Peter Grimes, starring Stuart Skelton as the eponymous fisherman (Picture: Robert Workman)
Peter Grimes, starring Stuart Skelton as the eponymous fisherman (Picture: Robert Workman)

There are several reasons to catch this revival of Peter Grimes.

Chief among them is the blistering performance of Stuart Skelton as the titular fisherman suspected of killing his young apprentices.

Skelton’s lustrous voice combines beauty and power, and his upper register is full of money-note thrills. However, it’s the risks he takes that push his interpretation into the realm of greatness.
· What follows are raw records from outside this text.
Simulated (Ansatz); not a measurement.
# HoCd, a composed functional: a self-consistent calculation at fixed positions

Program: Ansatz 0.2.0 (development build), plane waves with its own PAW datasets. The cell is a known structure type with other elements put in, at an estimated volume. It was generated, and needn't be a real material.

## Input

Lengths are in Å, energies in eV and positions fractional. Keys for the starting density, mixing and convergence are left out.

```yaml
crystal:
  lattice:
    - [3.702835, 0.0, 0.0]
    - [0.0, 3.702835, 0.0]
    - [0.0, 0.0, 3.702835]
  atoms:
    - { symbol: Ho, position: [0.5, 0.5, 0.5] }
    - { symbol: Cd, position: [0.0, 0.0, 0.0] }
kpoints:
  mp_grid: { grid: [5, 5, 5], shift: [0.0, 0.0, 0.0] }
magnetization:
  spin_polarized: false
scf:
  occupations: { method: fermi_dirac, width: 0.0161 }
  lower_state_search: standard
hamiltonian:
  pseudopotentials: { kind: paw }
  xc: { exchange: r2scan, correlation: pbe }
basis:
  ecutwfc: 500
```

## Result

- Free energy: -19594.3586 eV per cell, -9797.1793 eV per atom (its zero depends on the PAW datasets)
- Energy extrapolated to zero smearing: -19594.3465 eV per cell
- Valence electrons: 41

When he sings the opening of the mystical soliloquy Now The Great Bear And Pleiades on the quietest sustained E imaginable – a real tightrope feat of breath control – it draws his characterisation of Grimes to new levels of vulnerability and loneliness.

David Alden’s expressionistic production, which places the action in the 1940s, feels tighter than it did in 2009, too. The stylised, angular gestures are sharper and the details more nuanced.

However, certain elements don’t work – for example, why is a butch, metropolitan lesbian running a seaside tavern? – and Alden’s efforts to satirise the hypocrisy of Grimes’s neighbours sometimes feel strained.

Musically, however, it’s hard to fault. Elza van den Heever is vocally and dramatically knockout as Grime’s friend Ellen and Iain Paterson gives a towering performance as the tough-love naval officer Balstrode.

In a terrific supporting ensemble, Dame Felicity Palmer stands out as a piece of luxury casting in the pivotal role of Mrs Sedley. With Edward Gardner’s white-knuckle conducting and the chorus on top form, it adds up to a show with a punch.